SQL 2008 Fulltext Query Performance issue using FREETEXT and CONTAINS June 6, 2010
Posted by Chirag in Full Text Search, SQL 2005, SQL 2008, SQL 2008 R2, SQL Server 2008.Tags: Fulltext, Performance, SQL 2008, SQL 2008 R2, T-SQL
trackback
Of all the things that have improved in SQL 2008 Fulltext seems to have taken a step backwards. We were helping one of our clients upgrade from SQL 2005 to SQL 2008. They are a 24×7 shop with a framework that supports various websites for their customers. Fulltext is heavily used for text based searches on the websites. We had set up a test rig for them on SQL 2008 to test their applications. The testing process revealed sever performance issues with the text based searches. We investigated and identified the cause of the performance degradation to be the FREETEXT clause used in a multiple OR condition.
Issue:
A fulltext query using the FREETEXT predicate in a multiple OR combination works magnitudes slower in SQL 2008 than in SQL 2005 like for like vanilla installs. We tested this in SQL 2008/R2 and the same issue persists so it pointed to an engine issue in the way fulltext query plans were generated and handled in SQL 2008.
Eg.
SELECT A.Col1, A.Col2, B.Col1, B.Col1….
FROM TableA AS A LEFT JOIN TableB AS B ON A.ID = B.A_ID
WHERE FREETEXT((A.Name, A.Description), ‘SomeSearchText’)
OR FREETEXT((B.Name, B.Description),’SomeSearchText’)

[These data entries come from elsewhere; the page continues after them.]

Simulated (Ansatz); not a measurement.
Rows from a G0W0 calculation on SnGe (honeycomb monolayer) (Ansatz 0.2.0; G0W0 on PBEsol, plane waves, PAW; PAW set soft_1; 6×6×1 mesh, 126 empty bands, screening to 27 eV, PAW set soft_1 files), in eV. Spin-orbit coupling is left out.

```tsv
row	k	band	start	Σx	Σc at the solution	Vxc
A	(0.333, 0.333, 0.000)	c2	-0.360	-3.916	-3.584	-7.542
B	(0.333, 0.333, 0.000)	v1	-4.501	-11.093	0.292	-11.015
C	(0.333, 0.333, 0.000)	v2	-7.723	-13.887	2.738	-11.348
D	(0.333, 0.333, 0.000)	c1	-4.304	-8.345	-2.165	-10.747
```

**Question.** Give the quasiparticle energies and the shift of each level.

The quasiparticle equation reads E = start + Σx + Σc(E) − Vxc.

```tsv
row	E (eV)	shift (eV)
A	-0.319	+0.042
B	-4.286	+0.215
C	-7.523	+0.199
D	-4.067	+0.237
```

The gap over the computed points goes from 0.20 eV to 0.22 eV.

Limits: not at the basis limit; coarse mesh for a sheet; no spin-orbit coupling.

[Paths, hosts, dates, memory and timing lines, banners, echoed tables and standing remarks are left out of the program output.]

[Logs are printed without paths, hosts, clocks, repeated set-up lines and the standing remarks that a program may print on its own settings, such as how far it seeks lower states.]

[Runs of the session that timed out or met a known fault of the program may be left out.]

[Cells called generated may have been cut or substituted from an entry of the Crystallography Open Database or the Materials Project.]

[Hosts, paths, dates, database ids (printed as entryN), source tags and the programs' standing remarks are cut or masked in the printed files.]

The fulltext catalog encapsulates multiple tables which each have a single fulltext index.
Workaround:
After thorough investigation we identified a workaround for this issue, it is to separate the query using a UNION clause which has extremely good performance on SQL 2008/R2.
Eg.
SELECT A.Col1, A.Col2, B.Col1, B.Col1….
FROM TableA AS A LEFT JOIN TableB AS B ON A.ID = B.A_ID
WHERE FREETEXT((A.Name, A.Description), ‘SomeSearchText’)
UNION
SELECT A.Col1, A.Col2, B.Col1, B.Col1….
FROM TableA AS A LEFT JOIN TableB AS B ON A.ID = B.A_ID
WHERE FREETEXT((B.Name, B.Description),’SomeSearchText’)
Unfortunately, this leads to code bloat and may not be the best approach to resolve this issue as it could mean many man hours to update the related code which could be hundreds of stored procedures as was in our clients case.
We raised a PSS case with Microsoft to identify the root cause and possibly provide a solution for the same.
I have attached the repro scripts I provided Microsoft to help them recreate the issue:
- FREETEXT_Issue_CreateSchema.sql => Contains the Sample Schema Creation Script
- FREETEXT_Issue_Query.sql => Contains the Sample Problem Queries and the Workarounds we have found
Instructions to Reproduce the issue(Run in SQL 2005 and SQL 2008 instances preferably similar hardware/software settings):
- Run the FREETEXT_Issue_CreateSchema.sql Script => this will create the schema and populate the tables and the fulltext catatlog
- Wait for the fulltext catalog to finish population
- In a separate window run the FREETEXT_Issue_Query.sql script, switch to the messages tab and compare the CPU times in the output.
Microsoft confirmed that this was a BUG in the SQL 2008/R2 and infact affected the CONATINS clause too. They confirmed that it would take a substantial design change to fix this issue. After much persistence they have confirmed that a fix will be released as a Cumulative update “soon”. I will update this blog with the appropriate link for the Cumulative update as soon as it is released.
UPDATE: (24th August 2010)
Microsoft has released a patch which resolves this issue in the SQL 2008 SP1 CU9 rollout. You can obtain it from here: http://support.microsoft.com/kb/2083921. I am still awaiting confirmation for SQL 2008 R2. Will update as soon as I have more news.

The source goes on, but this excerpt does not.